The crucial points of the explanation: there is no hallucinogen and Nadan certainly doesn’t take one, Nadan is dead by the end of the story or shortly thereafter, and the last few entries of the journal are forged by some US governmental agency trying to cover up their killing of Nadan.
The explanation does indeed give shape to the story where I could not find any before. It sounds like Mr. Tallman was led to these conclusions by looking at the Biblical Jesus parallel, which in retrospect makes great sense, but which I wouldn’t have considered, not having that background myself. The whole “play” business clearly matches up with the passion play, but oh well, my mind just didn’t work that way. I should have figured out the “Sunday we will be great again” business in connection with Easter, however, so there I’ll chide myself. I’ll chide Wolfe, however, for inserting the red herring of the supposed presence of the hallucinogen, which serves thematic purposes but, to use a timely analogy, makes the story NP-hard: you can verify a solution very quickly, but finding one is damn near impossible because of the multiplication of possibilities involved. And one key clue, that the quality of the journal’s prose decreases once the forgery machine is writing, is amusing to me because I don’t find Nadan’s prose particularly high-quality.

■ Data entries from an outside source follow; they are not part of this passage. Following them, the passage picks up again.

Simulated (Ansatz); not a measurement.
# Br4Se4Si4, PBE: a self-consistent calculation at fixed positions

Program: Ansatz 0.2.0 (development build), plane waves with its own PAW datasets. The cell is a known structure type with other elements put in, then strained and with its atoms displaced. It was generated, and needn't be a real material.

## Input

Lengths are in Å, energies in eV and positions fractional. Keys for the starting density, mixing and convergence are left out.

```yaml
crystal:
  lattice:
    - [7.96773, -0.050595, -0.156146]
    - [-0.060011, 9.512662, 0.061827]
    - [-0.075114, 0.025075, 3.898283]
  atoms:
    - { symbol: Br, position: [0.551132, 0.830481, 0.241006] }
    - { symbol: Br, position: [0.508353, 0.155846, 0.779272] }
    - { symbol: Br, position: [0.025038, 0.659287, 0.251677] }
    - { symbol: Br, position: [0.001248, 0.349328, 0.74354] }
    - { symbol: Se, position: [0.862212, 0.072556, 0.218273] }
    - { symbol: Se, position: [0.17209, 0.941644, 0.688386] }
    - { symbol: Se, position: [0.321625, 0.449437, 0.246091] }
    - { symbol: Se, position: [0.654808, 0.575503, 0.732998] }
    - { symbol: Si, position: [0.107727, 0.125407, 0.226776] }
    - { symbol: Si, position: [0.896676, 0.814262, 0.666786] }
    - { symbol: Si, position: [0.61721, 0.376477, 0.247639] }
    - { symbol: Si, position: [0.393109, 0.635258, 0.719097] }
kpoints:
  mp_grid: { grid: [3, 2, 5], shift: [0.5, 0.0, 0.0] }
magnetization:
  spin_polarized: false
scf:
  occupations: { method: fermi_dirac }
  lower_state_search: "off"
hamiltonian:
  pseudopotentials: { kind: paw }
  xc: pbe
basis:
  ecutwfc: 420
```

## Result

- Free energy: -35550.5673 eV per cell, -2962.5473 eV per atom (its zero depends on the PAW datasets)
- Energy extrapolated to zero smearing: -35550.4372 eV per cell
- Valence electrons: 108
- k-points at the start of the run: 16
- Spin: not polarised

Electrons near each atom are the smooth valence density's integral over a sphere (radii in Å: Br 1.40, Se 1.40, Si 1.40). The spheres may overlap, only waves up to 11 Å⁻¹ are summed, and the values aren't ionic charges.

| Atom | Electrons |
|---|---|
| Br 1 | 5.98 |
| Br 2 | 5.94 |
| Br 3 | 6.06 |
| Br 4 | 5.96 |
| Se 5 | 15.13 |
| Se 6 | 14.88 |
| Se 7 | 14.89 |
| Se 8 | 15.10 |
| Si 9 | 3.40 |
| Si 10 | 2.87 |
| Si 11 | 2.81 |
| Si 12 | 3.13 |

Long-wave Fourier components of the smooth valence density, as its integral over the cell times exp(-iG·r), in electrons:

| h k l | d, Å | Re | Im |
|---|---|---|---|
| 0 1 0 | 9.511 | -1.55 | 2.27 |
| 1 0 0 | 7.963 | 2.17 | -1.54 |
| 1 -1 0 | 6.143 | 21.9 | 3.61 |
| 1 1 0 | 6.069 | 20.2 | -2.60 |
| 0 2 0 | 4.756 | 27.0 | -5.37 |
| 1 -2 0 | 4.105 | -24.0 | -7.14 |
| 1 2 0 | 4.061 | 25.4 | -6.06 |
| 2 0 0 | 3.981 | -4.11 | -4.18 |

Still, the ultimate plot details are yet again interesting in revealing Wolfe’s seemingly strong anti-colonial attitudes once again. America looks even worse than it does on initial reading now that their evil plot is revealed, and Islam comes off as positively tolerant. At least in recent years, Wolfe has been something of a Catholic populist right-winger, and so I find it hard to believe he would write this story today. I would say the same of Fifth Head of Cerberus, but here he goes even further and seems to hold up today’s third world as a better model for humanity than Ugly America. Post-Vietnam syndrome?
There were others who claimed knowledge of the story’s plot (and therefore meaning) without giving it. Since all the explanations I found online and elsewhere (including several academic texts, which do their best to fudge the fact that their authors do not have an explanation for the story) fell far short of the satisfaction of Mr. Tallman’s, I’m inclined to be skeptical.